In 2012, Gabby Douglas was an adorable tiny underdog who won the all-around gold medal in gymnastics at the London Olympics. This weekend, at the City of Jesolo Trophy in Italy, she was the veteran trying to make a comeback.
In American gymnastics, comebacks are nearly impossible. But Douglas looked incredibly good at her first competition in more than two years. This week, the gymnternet is cheering her amazing accomplishment: finishing fourth in a small competition at which all of America’s biggest rivals were absent—more than three points behind a newer incredible American talent, Simone Biles.
The shining moments of a gymnast's career are cruelly brief. Consider Douglas and Biles: Douglas was born on December 31, 1995, making her eligible not just for the London Olympics (you have to be 16 in the competition year) but also, by one day, made her eligible to compete in international meets the year before—essential preparation for the 2012 Games. She was at the peak of her abilities then—when she won the most important gymnastics event, the all around—even though she'd never won an individual world championship medal.
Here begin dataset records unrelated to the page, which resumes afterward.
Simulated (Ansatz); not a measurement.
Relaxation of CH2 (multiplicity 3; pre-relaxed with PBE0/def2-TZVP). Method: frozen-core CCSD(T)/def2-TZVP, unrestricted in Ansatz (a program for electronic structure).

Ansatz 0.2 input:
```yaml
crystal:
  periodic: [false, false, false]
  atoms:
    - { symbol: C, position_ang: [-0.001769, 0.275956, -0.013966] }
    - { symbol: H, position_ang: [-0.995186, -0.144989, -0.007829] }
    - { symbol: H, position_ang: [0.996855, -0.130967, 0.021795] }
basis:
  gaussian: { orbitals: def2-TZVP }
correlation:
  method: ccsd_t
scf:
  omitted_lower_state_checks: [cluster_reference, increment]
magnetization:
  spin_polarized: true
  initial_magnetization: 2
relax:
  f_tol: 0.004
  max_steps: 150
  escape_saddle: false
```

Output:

Biles was born 15 months later, on March 14, 1997. She was too young for London, but has won nine world championship medals in two years. She dominates every competition she enters. At the Jesolo meet where Douglas began her comeback, Biles won almost everything. She won the all-around by a massive margin, and she qualified in first place for the finals in every single event. Biles opted not to compete in bars finals, likely to rest, but won the other three. Despite her record, though, if Biles isn’t able to hang on for 18 more months—which, in gymnast terms, is forever—she'll miss her chance for Wheaties-box fame.
"I'm stronger than I was last time around," Douglas said late last year, when asked about training for the 2016 Olympics. "When I'm tumbling, I'm like, 'Wow. This is so much easier than before.'" Douglas, now 19, is more muscular and a few inches taller she was in 2012. (In the GIF above, via this Tumblr, she's doing one of the most difficult skills on beam, a back tuck with a full twist. It looks just as good as it did in 2012.)
This is very unusual in women’s gymnastics. The most talented kids, the ones with Olympic potential, start getting really good as tweens. By that time, they’re training crazy hours—some of them are home schooled and do two intense workouts a day. There’s one thing they can’t control, however: The gifts that the “puberty fairy,” as the gymternet calls it, will bring. Maybe she’ll bring more strength. Or maybe a few inches in height. Or maybe huge boobs. Gymnastics teaches one of the most important lessons of womanhood: Your competition is mostly younger and thinner than you.
Any significant physical change screws up a gymnast’s game. More weight means you need to be stronger to jump high enough to flip around without landing on your head. More height makes it worse, because you flip more slowly. I’ve just started taking adult gymnastics classes, and now that I’m eight inches taller, when I do back flips, I feel like I’m moving in slow motion—even though the ground is still moving in regular motion, towards my face. In 2008, American Nastia Liukin won the all-around gold medal at the Beijing Olympics. In 2012, she tried to come back. She was taller, and she looked exhausted. She fell on her best event, bars, and that was the end of her career.
Liukin is currently competing on "Dancing With The Stars." Other American champions who weren't able to regain their earlier glory include: Shawn Johnson, Dominique Moceanu, and Kim Zmeskal. Some older Russian gymnasts have moved to Azerbaijan, which is trying to build up its gymnastics program by scooping up gymnasts who couldn't make their national team.
To be sure, the number of non-teen gymnasts is rising. Uzbekistan's Oksana Chusovitina is training for the Rio Olympics and turning 40 this year. Russia's Ksenia Afansyeva is 23. But those countries have weaker programs than the U.S. If it's very difficult to sustain the level of fitness required for an elite gymnast as a youth, it's even harder if you've taken some time off to live like the rest of us.
America’s 2016 Olympics squad is so deep that it could field two medal-worthy teams. Douglas’s 2012 teammate, Aly Raisman, also competed in Jesolo, coming in third all-around. The highlight of Raisman’s performance was a repeat of her extremely difficult tumbling pass, which looks like this:
Raisman is the 2012 Olympic floor champion, but she came in third in that event. (Biles was first.)
Gymnasts are usually one of two types: Those who do the hardest tricks, and those who do easier tricks but make them look pretty. Raisman belongs to the first group; Douglas, the second. But Biles makes the hardest flips look beautiful, as if she were tumbling on a lower-gravity planet. For her, difficult tumbling looks easy—like the thing below, which is called the Biles. Because she invented it. She is tiny and jacked. She smiles a lot.
In February, Douglas made her ambition clear: "I want to make it big and make it better than last time... What's driving me is, I guess, 'cause no one's ever done it before," she said, referring to, it appears, winning back-to-back Olympic all-around gold medals. If Gabby wants to do that, she can't just be as good as she was in London. She'll have to beat Simone. Or some other teenager we haven't even heard of yet.